Estate Planning for couples with an Estate value less than £650k (2 x Nil Rate Band)

Updated: Feb 11

Most family homes are held as joint tenants meaning each person owns the property jointly. So a typical basic mirror Will leaves everything to surviving spouse/partner on first death. However, there are risks to both the survivor’s inheritance and that of the beneficiaries.

On 1st death RISKS to the surviving partner's inheritance:

Care fees

The surviving spouse/partner may need care in the future. If so, the entire inherited estate

– including the family home – would be assessed by the local authority to pay for that care.

Remarriage

On first death, the estate is solely owned by the surviving spouse/partner. If they remarry, the will is automatically revoked, which could lead to children being disinherited.

Creditors or bankruptcy

If the surviving partner went bankrupt or was the subject of claims by creditors, the entire inherited estate would be at risk.

On 2nd death RISKS to your children's and other beneficiaries' inheritance:

Divorce

If children or other beneficiaries get divorced, half of what you intended them to receive could end up in the hands of their ex.

Care fees

If children and other beneficiaries need care in the future, their assets – including their inheritance from you – could be assessed to pay for the cost of that care.

Creditors or bankruptcy

The estate inherited by a beneficiary is at risk if they go bankrupt or are subject to claims from creditors.

Generational inheritance tax (IHT)

A Will typically divides up an estate between beneficiaries. This adds to the beneficiaries’ own estates, which could then be subject to inheritance tax on their deaths.

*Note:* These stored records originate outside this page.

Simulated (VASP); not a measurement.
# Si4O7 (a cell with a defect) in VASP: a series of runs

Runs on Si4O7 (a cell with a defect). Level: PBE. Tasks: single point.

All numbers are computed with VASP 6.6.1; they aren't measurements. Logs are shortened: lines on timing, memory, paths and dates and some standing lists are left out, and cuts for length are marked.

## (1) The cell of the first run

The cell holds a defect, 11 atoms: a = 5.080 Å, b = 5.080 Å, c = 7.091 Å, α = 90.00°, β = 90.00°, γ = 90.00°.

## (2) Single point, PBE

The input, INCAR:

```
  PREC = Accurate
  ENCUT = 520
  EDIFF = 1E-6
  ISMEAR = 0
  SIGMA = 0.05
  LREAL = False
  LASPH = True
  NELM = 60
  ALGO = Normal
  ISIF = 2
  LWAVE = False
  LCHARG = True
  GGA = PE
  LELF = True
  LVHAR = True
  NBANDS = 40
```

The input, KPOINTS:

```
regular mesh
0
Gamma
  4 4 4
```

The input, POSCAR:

The type of ownership of your home is changed at HM Land Registry from ‘joint tenants’ to ‘tenants in common’. Each partner now owns half of the home. In addition, the Will creates two trusts – one for each partner. On first death, the Deceased’s share of the property is passed into their Property Protection Trust (PPT) or Flexible Life Interest Trust (FLIT) via the Will. Only half of the property is at risk. Still qualifies for residence nil rate band if there are lineal descendants (children, grandchildren etc). The surviving spouse can continue to use the assets owned by the trust. Assets held in the discretionary trust don’t add to a beneficiary’s estate.

Now protected from:

Care fees

Assets held in the trust are not part of the beneficiary’s estates. This means these assets cannot be assessed to pay for care fees.

Remarriage

If the surviving partner remarries, the assets in the trust cannot be taken into the new marriage. The surviving partner can still use the assets in the Trust but children cannot be completely disinherited.

Divorce

None of the inheritance intended for children or other beneficiaries will be lost to their ex if they get divorced.

Creditors or bankruptcy

If a beneficiary goes bankrupt or is subject to claims by creditors, inheritance held in the trust would not be subject to these claims.

Generational inheritance tax (IHT)

The inheritance held in the Trust doesn’t add on to beneficiaries’ own estates so it won’t affect their inheritance tax (IHT) liability or that of future generations.